3. Results and Analysis

3.1. Determination of the Number of Hidden Layer Neurons

The selection of the BP neural network model mainly relied on the comprehensive consideration of three indicators: R², ARV, and MSE. As the number of hidden layer neurons increased, different neural network models with hidden layer node numbers ranging from 1 to 20 were generated during the BP neural network operation. Each model was calculated 100 times, and the values of the three indicators were obtained and presented in the form of box plots.

As shown in Figure 7, the R² values of the various models were concentrated between 0.5 and 0.6, and the fitting results were relatively stable. The determination coefficient fluctuated slightly with the presence of hidden layer neurons, and Model 12 had the highest determination coefficient. The ARV values fluctuated around 0.5, and only a small difference was observed between the models. The MSE values were all between 0.03 and 0.04, and their overall trend of change (i.e., showing slight fluctuations with the increase in neurons) was similar to that of ARV. According to the distribution chart, Model 12 performed better than the other models on the whole. Therefore, considering the overall trend of the numerical changes and the degree of numerical discreteness, Model 12 was determined as the optimal model of the BP neural network. The input factor for Model 12 is the five band reflectance ratios, B8/B13, B7/B13, B8/B15, B7/B15, and B8/B16; the number of neurons in the hidden layer is 12; and the output layer is the chlorophyll-a concentration.

3.2. Analysis of Input Factor Connection Weights

Neural interpretation diagrams (NIDs) were constructed for Model 12, and straight lines were used to represent the connection weights between the input layer and the hidden layer and between the hidden layer and the output layer. The Garson algorithm was employed to analyse the sensitivity of the neural network based on connection weights, that is, to obtain the sensitivity of the weights through the neural network and use the product of the connection weights to obtain the importance of the input variables to the output variables (i.e., relative contribution value), which provides a reference for the improvement of subsequent models [22,23]. The neural interpretation diagram of the western waters of Hong Kong is shown in Figure 8.

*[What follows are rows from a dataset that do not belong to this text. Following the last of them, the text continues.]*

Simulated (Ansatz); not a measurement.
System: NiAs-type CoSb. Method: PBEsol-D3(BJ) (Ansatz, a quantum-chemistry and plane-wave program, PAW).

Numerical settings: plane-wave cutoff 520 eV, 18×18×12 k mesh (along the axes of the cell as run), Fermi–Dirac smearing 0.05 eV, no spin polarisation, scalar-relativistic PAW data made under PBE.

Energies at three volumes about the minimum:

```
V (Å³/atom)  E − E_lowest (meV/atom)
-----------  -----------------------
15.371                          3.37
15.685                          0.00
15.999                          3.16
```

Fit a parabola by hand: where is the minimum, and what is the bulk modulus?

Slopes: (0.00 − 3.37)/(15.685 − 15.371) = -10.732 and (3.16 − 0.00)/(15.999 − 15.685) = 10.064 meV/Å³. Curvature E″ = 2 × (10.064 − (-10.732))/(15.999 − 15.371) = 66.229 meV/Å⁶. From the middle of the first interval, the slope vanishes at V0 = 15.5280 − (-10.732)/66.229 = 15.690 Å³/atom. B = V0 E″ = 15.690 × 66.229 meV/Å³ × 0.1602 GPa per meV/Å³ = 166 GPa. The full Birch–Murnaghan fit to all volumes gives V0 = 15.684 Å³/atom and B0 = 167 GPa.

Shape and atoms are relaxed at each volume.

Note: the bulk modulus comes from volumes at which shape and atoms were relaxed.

In the neural interpretation diagram, B1 and B2 represent the biases added at each step, the black connecting lines represent positive signals, the thickness of the lines represents the degree of correlation between the input factors, and the grey connecting lines represent negative signals.

Given the dense connection lines in the neural interpretation diagram, observing the weight status of each input factor is inconvenient. Therefore, the Garson algorithm was used to generate a histogram of input factor connection weights, as shown in Figure 9. The relative contribution values of each input variable to the output variable in the model construction process were obtained under the condition that the number of hidden layer neurons was 12. The purpose was to clearly view the connection weight status of each input factor in the model construction process.

3.3. Model Accuracy Verification and Evaluation

On the basis of the Zhuhai-1 remote sensing images, a BP neural network model was constructed to predict the Chl-a concentration in the western waters of Hong Kong. The relative error (RE), root mean square error (RMSE), and mean relative error (MRE) are used as accuracy evaluation indicators, and their calculation formulae are, respectively, as follows.

$$RE=\frac{C_i-A_i}{C_i}100\%,$$

(8)

$$RMSE=\frac{{{\sum }_{i=1}^n(A_i-C_i)}^2}{n},$$

(9)

$$MRE=\frac{100\%}{n}\sum _{i=1}^n\left|\frac{C_i{-A}_i}{C_i}\right|,$$

(10)

The relative error (RE), root-mean-square error (RMSE), and MRE between the predicted and measured values are shown in

Table 5. Model accuracy validation.

Measured Concentration (μg/L)	Predicted Concentration (μg/L)	Relative Error (%)	Root-Mean-Square Error (μg/L)	Mean Relative Error (%)
15	14.53	3.10	2.12	9.66
19	18.41	3.06
23	21.87	4.90
19	23.14	21.80
19	18.04	5.02
15	14.52	3.19
4.8	5.64	17.70
21	17.10	18.52

, and the distribution of the predicted and measured Chl-a concentrations is given in Figure 10.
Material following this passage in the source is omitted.